Graziani wanted to strangulate Libya to prevent Al Mukhtar and his men from receiving material assistance from neighbouring Egypt. Towards that end, he ordered the construction of a 300-kilometre, 2-metre high by 3-metre wide wall from Bardiyat Slaiman port to Al Jagboub in the south along the Egyptian border.
Moreover, he authorised the creation of several concentration camps — in Al Aghaylha, Al Maghrun, Soluq and Al Abiyar among others — where thousands of Libyans were forced to live under complete Italian military control.

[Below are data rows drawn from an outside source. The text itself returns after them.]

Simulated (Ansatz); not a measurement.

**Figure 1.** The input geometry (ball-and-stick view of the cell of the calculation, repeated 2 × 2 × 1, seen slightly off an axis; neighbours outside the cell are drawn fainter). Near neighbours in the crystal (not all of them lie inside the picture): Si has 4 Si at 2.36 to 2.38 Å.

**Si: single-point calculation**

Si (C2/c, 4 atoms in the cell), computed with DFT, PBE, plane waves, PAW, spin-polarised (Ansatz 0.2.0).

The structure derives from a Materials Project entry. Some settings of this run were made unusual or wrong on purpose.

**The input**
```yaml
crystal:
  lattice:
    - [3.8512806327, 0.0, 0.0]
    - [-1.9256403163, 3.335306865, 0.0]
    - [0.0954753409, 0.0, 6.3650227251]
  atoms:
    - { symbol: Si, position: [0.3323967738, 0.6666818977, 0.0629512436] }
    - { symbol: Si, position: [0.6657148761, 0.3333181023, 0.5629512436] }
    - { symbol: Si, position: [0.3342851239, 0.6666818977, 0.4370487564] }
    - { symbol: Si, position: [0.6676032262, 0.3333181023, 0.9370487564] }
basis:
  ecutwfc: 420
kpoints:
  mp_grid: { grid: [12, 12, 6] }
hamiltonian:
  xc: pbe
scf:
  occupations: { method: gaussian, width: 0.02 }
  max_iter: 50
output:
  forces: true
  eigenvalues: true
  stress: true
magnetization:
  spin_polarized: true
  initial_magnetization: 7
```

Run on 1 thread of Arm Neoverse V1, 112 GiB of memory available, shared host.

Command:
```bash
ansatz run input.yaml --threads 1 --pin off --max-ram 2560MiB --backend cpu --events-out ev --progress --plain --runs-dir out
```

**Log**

Those who escaped detention fled to the Jabal Al Akhdar or hid deep in the desert, living in severe conditions. These measures caused the deaths of thousands of men, women, elderly folk and children — directly through public hangings and shootings or indirectly due to hunger and illness.
Graziani placed over 100,000 Libyans in his infamous concentration camps between 1929 and 1931 and, according to authors Hala Khamis Nassar and Marco Boggero, who penned the essay titled Legacy of Libyan Freedom Fighter — Omar Al Mukhtar (published in The Journal of North African Studies in June), an estimated 40,000 were killed in these facilities.
Life was miserable in the camps and thousands died of hunger or illness. In the words of Dr Todesky, chairman of the Italian Army Health Department: “From May 1930 to September 1930, more than 80,000 Libyans were forced to leave their land and live in concentration camps; they were taken 300 at a time, watched by soldiers to make sure that the Libyans went directly to the concentration camps … By the end of 1930 all Libyans who live[d] in tents were forced to go and live in the camps; 55 per cent of the Libyans died in the camps.”
A leading Libyan historian, Mahmoud Ali Al Tayyeb, said that in November 1930 at least 17 funerals were held each day in these camps.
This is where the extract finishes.